[3rd@EMEA District] girls breaks out of SBT jail

harmonbee 1077

This is the Runner deck I took to the EMEA District. It went 3-0-1: winning against A Teia (AceEmpress, after a very lucky set of accesses), Ob (MrStyx) and Asa (xiaat, after the last-ditch run paid off), and then I got to ask for my first ever ID in round 7 (nervousnightjar). Combined with a Nuvem with a funny backstory which went 3-2, I made third place at the District. I'm still surprised while typing this, even though I've already typed this for the Nuvem writeup...

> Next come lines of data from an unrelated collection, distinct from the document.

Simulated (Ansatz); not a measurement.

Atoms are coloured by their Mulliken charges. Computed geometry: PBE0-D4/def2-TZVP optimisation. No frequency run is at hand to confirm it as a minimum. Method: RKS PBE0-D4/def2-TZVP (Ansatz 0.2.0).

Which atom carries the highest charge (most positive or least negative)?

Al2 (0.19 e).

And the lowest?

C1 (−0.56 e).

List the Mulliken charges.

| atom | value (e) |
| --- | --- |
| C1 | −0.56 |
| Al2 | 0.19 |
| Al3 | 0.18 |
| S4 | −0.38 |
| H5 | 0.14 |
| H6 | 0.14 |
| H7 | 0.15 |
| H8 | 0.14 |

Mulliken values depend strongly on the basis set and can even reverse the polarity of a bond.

Unlike the Nuvem deck, girls has very much continued to be a QEH project, with four builders (myself, AceEmpress, Hello and MattOhNo) taking the deck in various different directions. AceEmpress also took a variant of girls (running Beatriz Friere Gonzalez!) to this district and went 2-1 with it.

Needless to say, but girls holds a very special place in my heart as my first big deckbuilding success - so when SBT banned Trick Shot and unceremoniously threw the girls deck into the trash, I wasn't having the best day. But rather than giving up, I resolved to try and keep the deck working.

Enter Jailbreak, my beloved. It kicked the door into my heart or something. (ow)

Jailbreak is no Trick Shot, and the deck is definitely less generically powerful as a result. But its ability to challenge both HQ and R&D is very useful. Corps are quick to protect R&D against this deck due to its existing reputation and the text on Akiko Nisei - this reminds them that other servers exist and can have agendas in them. The draw is nice enough too.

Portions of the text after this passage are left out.